Hunter Biden, the second son of US Vice President Joe Biden has become a member of the Board of Directors of oil and gas holding Burisma, which engages in hydrocarbon production in Ukraine. Biden Jr. expressed hope that his knowledge would benefit the Ukrainian people.
The report says that in the company, Hunter will be supervising the legal department and engage in promoting the company in international organizations. His main job will remain with Schiller & Flexner LLP law firm based in New York.
Biden will advise on “transparency, corporate governance and responsibility, international expansion and other priorities” to ”contribute to the economy and benefit the people of Ukraine.”
Joe Biden’s senior campaign adviser in 2004, financier Devon Archer, a business partner of Hunter Biden’s, also joined the Bursima board claiming it was like ‘Exxon in the old days’.
Biden Jnr’s resume is unsurprisingly sprinkled with Ivy-league dust – he is on the Chairman’s Advisory Board for the National Democratic Institute, a director for the Center for National Policy and the US Global Leadership Coalition comprising 400 American businesses, NGOs, senior national security and foreign policy experts.
Former US President Bill Clinton appointed him an Executive Director of E-Commerce Policy and he was honorary co-chair of the 2008 Obama-Biden Inaugural Committee.
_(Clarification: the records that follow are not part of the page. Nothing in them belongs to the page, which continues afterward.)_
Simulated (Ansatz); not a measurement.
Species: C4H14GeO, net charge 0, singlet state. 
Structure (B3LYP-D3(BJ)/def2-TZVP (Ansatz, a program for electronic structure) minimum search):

Burisma Holdings was set up in 2002. Its licenses cover Ukraine’s three key hydrocarbon basins, including Dnieper-Donets (in eastern Ukraine), Carpathian (western) and Azov-Kuban (southern Ukraine).
The Biden board news came as Gazprom moved Ukraine to a prepaid gas delivery regime and sent Naftogaz, Ukraine’s gas champion, a $1.66 billion bill for June with a June 2 deadline.
Ukraine currently stores about 9 billion cubic meters of gas, and by the winter needs 18.5bcm. Kiev bought 27.7 billion cubic meters from Gazprom for which it still owes some $3.5 bn in 2013.
Gazprom is demanding Kiev pays $485 per 1,000 cubic meters, raised from $268.50. Kiev rejects the new price as “politically motivated” and refuses to pay its debt.